The Durham Performing Arts Center punches well above its weight, both as a venue and as a draw for events and performances. It also helps that I can walk to DPAC, which I did twice in the past week. My first visit was to see Shucked, a touring Boadway musical comedy. My second visit was to listen to a lecture from Dr. Jordan Peterson as part of his current tour.
My Shucked visit was not as originally intended. Illness forced a change in plans as my expected guests were unable to come and my weekend plans were scuttled. In an era of digital tickets, I was still able to go and managed to find a home for one of the others. I knew very little about the show going into it, which was probably for the best. The premise bordered on the ridiculous but that was deliberate and the writers leaned in hard to the corn motif with what is surely the highest concentration of corny jokes in the history of musical theater. One of the minor character’s monologues were the piece de resistance of this corny humor and he got the biggest laugh of the evening with a joke about how politicians are like diapers. I haven’t seen Book of Mormon but a few people said Shucked was like a toned-down version of that show. It had some vulgarity but wasn’t blasphemous. I’m glad I didn’t travel to New York to see it (especially after seeing Hamilton when I was in New York in January), but it was a nice change of pace on a Thursday evening.
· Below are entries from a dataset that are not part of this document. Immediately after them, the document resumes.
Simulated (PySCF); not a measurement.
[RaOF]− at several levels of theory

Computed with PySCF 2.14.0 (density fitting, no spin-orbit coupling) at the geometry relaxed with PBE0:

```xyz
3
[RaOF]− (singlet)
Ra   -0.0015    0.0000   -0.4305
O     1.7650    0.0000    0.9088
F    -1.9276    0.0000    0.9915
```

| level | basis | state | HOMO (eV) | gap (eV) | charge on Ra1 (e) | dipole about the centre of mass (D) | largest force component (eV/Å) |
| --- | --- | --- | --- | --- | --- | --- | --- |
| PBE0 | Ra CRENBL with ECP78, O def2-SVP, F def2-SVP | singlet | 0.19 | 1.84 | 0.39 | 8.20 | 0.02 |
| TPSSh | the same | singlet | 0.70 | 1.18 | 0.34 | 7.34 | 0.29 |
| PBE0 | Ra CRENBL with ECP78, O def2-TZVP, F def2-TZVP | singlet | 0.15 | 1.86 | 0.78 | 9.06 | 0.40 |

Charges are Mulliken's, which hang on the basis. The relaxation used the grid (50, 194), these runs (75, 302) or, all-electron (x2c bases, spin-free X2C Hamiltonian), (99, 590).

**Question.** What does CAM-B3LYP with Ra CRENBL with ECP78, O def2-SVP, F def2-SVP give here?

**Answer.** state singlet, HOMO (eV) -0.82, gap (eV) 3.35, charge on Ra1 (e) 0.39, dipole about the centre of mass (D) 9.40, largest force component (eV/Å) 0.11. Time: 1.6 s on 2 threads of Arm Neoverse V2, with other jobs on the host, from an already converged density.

Dr. Peterson’s lecture was much more what I anticipated it would be and more impactful. It was a solo trip and the second time I’ve seen him give a lecture. And while I wish he (and everyone else) would refrain from Twitter/X, his writings and his recorded lectures have been of great value to me during the past few years. The lecture focused on conscience through the lens of the stories of Elijah, Jacob, and Jonah and how those Old Testament stories offered a preemptive repost to Nietscheze’s idea that man would be able to reconstruct a value system after the death of God, how the existence of conscience itself points to problems with Nietscheze’s claims. The lecture paralleled the thoughts contained in the prologue to his latest book, which I started reading just this weekend so it was almost like spaced repetition of the ideas as you might study flashcards in order for the content to seep deeper into memory. These two exposures to a particular passage of scripture aren’t even the only ones I’ve had recently as one came up in my church small group as well a few weeks ago. It has all left me thinking about creating still and quiet instead of crowding it out with noise and stimulation at all times since that quiet is where the best things come from.